Chief Executive Leung Chun-ying is expected to get fresh backing from President Xi Jinping and Premier Li Keqiang when he meets the new state leaders in Beijing tomorrow.
Hong Kong's leader will use his trip to the capital to explain his cross-border policy to officials and gain their support.
Leung arrived in Beijing yesterday, just as the new central government line-up was announced. He will spend the next few days meeting new ministers and heads of departments whose work is related to Hong Kong.
The highlight of the trip would be his meeting with the "two state leaders", according to a Hong Kong official.
He will make a short trip to the nearby city of Tianjin before returning to Hong Kong on Wednesday.
Among the officials he may meet is Minister of Public Security Guo Shengkun .
Secretary for Security Lai Tung-kwok is travelling with the chief executive.
Leung and Guo will likely discuss issues including a possible tightening of requirements for mainlanders to visit Hong Kong.

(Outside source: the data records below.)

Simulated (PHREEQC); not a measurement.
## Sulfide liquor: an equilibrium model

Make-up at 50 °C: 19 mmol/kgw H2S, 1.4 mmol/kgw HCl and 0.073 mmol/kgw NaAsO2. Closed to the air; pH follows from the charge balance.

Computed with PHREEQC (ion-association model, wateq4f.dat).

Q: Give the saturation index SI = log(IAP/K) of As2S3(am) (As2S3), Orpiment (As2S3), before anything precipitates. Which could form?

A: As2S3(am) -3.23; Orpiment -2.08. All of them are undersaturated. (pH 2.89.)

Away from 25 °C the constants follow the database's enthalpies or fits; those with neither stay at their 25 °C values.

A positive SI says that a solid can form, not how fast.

The chief executive's stated policy of putting Hong Kong people first - and particularly the drastic curbs imposed on milk powder exports to the mainland - has raised eyebrows in Beijing. Although top leaders are backing Leung fully in public, in private some officials have voiced concerns. Some were particularly unhappy that Leung did not give them advance notice before announcing the curbs, a source said.
Leung is expected to explain the policy and help officials understand that the limit on baby formula exports is only temporary and was introduced in urgent response to strong public reaction in Hong Kong.
"He has some explaining to do," said Bernard Chan, a Hong Kong delegate to the National People's Congress (NPC).
This is Leung's third official visit to Beijing in three months. Other agencies that he may visit include the People's Bank of China and the National Development and Reform Commission.
Leung may also meet Politburo standing committee member Zhang Dejiang , the new head of the NPC, and Li Yuanchao , the new vice-president.
In Hong Kong, Secretary for Food and Health Dr Ko Wing-man said he hoped the curbs on infant formula exports introduced this month would not undermine the relationship between the city and the mainland.
"We have repeatedly said that this is a last resort, and not directed against individual travellers, because the [city's] government does not have a negative attitude towards individual travellers," he said.
The measures were directed at parallel-goods traders, he added.
"I really don't want to see this incident influence the relationship between people in Hong Kong and on the mainland."